This 1981 corner shot is from a comprehensive survey of the city taken that year of almost all the Downtown streets. It shows the corner of Nelson Street with Hornby, and the massive bulwark base that was covered in mosaic tile, with the tower of the BC Electric Company’s headquarters rising above. Today the tower is still there, but it looks quite a bit different, The original 1957 tower was designed by Thompson, Berwick, Pratt and Partners and was the first significantly tall building south of Georgia Street. Ned Pratt was the lead architect, but Ron Thom, who had apprenticed with the company, also played a significant role and was made a partner on the building’s completion. The narrow tapered design allowed every desk to be no more than 15 feet from a window, and the blue, green and black mosaic tile patterns were designed by artist B.C. Binning. The original curtain wall of porcelain coated metal panels covered an innovative structural system of cantilevered floors supported by a central service core with slender external supports.

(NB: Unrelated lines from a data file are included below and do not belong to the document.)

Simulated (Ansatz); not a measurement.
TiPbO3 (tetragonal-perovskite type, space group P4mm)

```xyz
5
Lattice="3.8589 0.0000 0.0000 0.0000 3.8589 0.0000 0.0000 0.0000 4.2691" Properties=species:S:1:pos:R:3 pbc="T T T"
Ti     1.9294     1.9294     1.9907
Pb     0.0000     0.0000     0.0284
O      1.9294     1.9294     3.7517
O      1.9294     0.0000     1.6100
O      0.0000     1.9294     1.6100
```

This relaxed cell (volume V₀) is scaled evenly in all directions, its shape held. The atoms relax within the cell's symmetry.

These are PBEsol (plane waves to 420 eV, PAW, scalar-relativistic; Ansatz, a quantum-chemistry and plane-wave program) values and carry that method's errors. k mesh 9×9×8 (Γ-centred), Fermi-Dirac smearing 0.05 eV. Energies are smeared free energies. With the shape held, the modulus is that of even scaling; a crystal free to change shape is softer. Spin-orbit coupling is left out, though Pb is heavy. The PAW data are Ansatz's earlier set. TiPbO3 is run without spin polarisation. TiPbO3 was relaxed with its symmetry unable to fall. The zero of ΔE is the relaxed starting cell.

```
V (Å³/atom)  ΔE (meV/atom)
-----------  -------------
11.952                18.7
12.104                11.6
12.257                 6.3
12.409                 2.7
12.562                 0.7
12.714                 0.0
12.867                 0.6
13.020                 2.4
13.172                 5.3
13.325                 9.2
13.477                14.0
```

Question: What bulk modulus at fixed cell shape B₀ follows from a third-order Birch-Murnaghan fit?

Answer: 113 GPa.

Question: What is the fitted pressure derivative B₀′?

If the design had a flaw, it was the street frontage to Hornby which was definitely ‘back of house’. In the early 1990s the company moved on to a new headquarters, and by 1995 it had taken on a new role. The frame was stripped and re-clad (with a residential code glazing system that also allowed more light into the units, and opening windows). There are 242 residential condo units, and 100 office units. Paul Merrick Architects designed the conversion, called The Electra, and they managed to redesign the Hornby frontage, and the corner, to introduce retail units and liven up the previously dead frontage.